AMSA handout (Getty Images) showing refined search zone (28 March 2014)
Day 22: Five aircraft spot multiple obkects of various colours, ships to locate
Media reports (Guardian) include that Australian authorities are analysing photographs of the objects taken by the aircraft on Friday. A Chinese patrol ship, Haixun 01, one of six ships in the area, had made it to the new search zone on Friday.
In addition, (Awani) reported that Minister Hishammuddins said nothing suspicious was found on the MH370 pilot’s Captain Azaharie's flight simulator, which has been investigated by the Malaysian police working with the FBI. He said the final information will come from the Inspector General of Police Tan Sri Khalid Abu Bakar.
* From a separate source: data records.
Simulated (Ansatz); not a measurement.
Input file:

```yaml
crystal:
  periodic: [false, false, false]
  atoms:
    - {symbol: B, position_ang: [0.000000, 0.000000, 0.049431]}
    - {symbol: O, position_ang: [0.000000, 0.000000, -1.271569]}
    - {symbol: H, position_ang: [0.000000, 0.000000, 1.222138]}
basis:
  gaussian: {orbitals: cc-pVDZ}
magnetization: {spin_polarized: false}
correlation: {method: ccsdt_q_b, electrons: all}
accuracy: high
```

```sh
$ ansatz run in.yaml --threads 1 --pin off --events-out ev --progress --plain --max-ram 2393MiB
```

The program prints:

[11.30am AEDT, Saturday, 29 March 2014] AMSA issued the following announcement summarising the search update this morning:
"Search operation for Malaysia Airlines aircraft: Update 26
Friday’s search area for the missing Malaysian Airlines flight MH370 was shifted north after international air crash investigators in Malaysia updated their previous analysis of the likely aircraft movements.
The Australian Transport Safety Bureau (ATSB) assessed this update as credible, and advised AMSA of the new basis for a revised search area.
AMSA then applied the effects of weather and currents to develop today’s search area.
Five aircraft spotted multiple objects of various colours during Friday’s search.
The objects cannot be verified or discounted as being from MH370 until they are relocated and recovered by ships. It is not known how much flotsam, such as from fishing activities, is ordinarily there. At least one distinctive fishing object has been identified.
Today’s weather is expected initially to be suitable for searching but conditions are expected to deteriorate later in the day.
The Chinese Maritime Safety Administration ship Haixun 01 has been on scene for relocating objects from first light.
Search activities today will involve a total of 8 aircraft.
They include three Royal Australian Air Force (RAAF) P3 Orions, a Japanese Coast Guard jet, a Japanese P3 Orion, a Royal New Zealand Air Force (RNZAF) P3 Orion, a Chinese People’s Liberation Army Air Force Ilyushin IL-76, and one civil jet acting as a communications relay.
The first aircraft to depart was the Chinese Ilyushin IL-76, which departed at 9:05am.
The first RAAF P3 Orion departed at 9:50am, with two others scheduled to depart about 12pm and 2pm.
The civil jet is scheduled to depart about 1pm.
The Japan Coast Guard jet is scheduled to depart about 2pm.
The Royal New Zealand Air Force (RNZAF) P3 Orion is scheduled to depart about 3pm.
The Japanese P3 Orion is scheduled to depart about 4pm
Six ships are expected to reach the search area today, tasked with relocating the objects sighted, but will arrive late in the day or after dark."